For £72 odd per week Job Seeker's Allowance, I'm supposed to spend 35 hours per week job seeking - not much more than £2 an hour. A fairly clear incentive to not claim JSA, and thus not be counted as seeking work.
My job seeking comprises trawling through e-mails with links to jobs, looking for ones for which I have skills/experience that seems to match the recruiter's requirements and that don't involve absurd amounts of travelling or relocation.
This is a needle in a haystack exercise; although I do find jobs that my skills/experience do somewhat match, the applications in the main fall into a black hole. One or two "unfortunately" e-mails do come back and I suppose it's better to fal at the first hurdle on these things rather than failing to be the best at interview.
"There are jobs out there if people want them; they just have to look" is the mantra, but asserting the first clause does not make it true, however many times or however forcefully it is repeated. As to the second clause, it seems absurd. In what sense are jobs "hidden" and if they are, why?
My experience is that jobs are advertised by more than one agency, and are put in e-mails over and over again, such that I'm always finding jobs I've already applied for or already seen and decided not to apply for.

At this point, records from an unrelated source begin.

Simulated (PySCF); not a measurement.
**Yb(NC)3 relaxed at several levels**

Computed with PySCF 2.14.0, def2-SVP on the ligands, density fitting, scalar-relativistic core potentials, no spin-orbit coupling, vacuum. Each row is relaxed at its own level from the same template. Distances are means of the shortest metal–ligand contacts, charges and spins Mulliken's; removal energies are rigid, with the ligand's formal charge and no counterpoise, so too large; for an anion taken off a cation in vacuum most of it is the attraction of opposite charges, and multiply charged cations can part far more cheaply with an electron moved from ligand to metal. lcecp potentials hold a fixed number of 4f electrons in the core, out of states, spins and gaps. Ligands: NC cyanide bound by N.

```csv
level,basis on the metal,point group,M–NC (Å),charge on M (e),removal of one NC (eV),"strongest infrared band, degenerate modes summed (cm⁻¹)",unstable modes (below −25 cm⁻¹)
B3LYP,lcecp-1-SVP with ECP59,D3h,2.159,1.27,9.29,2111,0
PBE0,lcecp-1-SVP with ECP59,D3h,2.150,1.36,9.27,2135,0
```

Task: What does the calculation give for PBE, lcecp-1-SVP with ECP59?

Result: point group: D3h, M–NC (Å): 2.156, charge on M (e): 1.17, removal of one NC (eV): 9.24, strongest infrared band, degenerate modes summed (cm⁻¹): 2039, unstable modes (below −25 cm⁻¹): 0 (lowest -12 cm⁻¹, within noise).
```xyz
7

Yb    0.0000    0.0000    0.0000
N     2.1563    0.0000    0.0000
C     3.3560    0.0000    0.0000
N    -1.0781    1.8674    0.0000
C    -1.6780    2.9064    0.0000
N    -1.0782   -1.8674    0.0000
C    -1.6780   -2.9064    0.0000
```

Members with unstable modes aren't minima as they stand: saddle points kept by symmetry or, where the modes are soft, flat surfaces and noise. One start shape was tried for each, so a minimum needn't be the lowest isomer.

These jobs are really positions - that is engagements for several hours a week for extended periods of time. And by recruiting people with experience and skills the recruiters are abdicating their responsibility of training the people they employ. Someone else can do that. This makes the situation all the more tricky. I wouldn't object to being trained, but there has to be a position to go with the training. Otherwise, how does one choose what training to receive? Bricklaying? PHP? Sage? Raisers' Edge?
Find what you enjoy and do that is another maxim, bit it is not compatible with paying the bills, nor with spending 35 hours a week job searching (which has to include applying for jobs) nor with matching skills/experience with the posts available.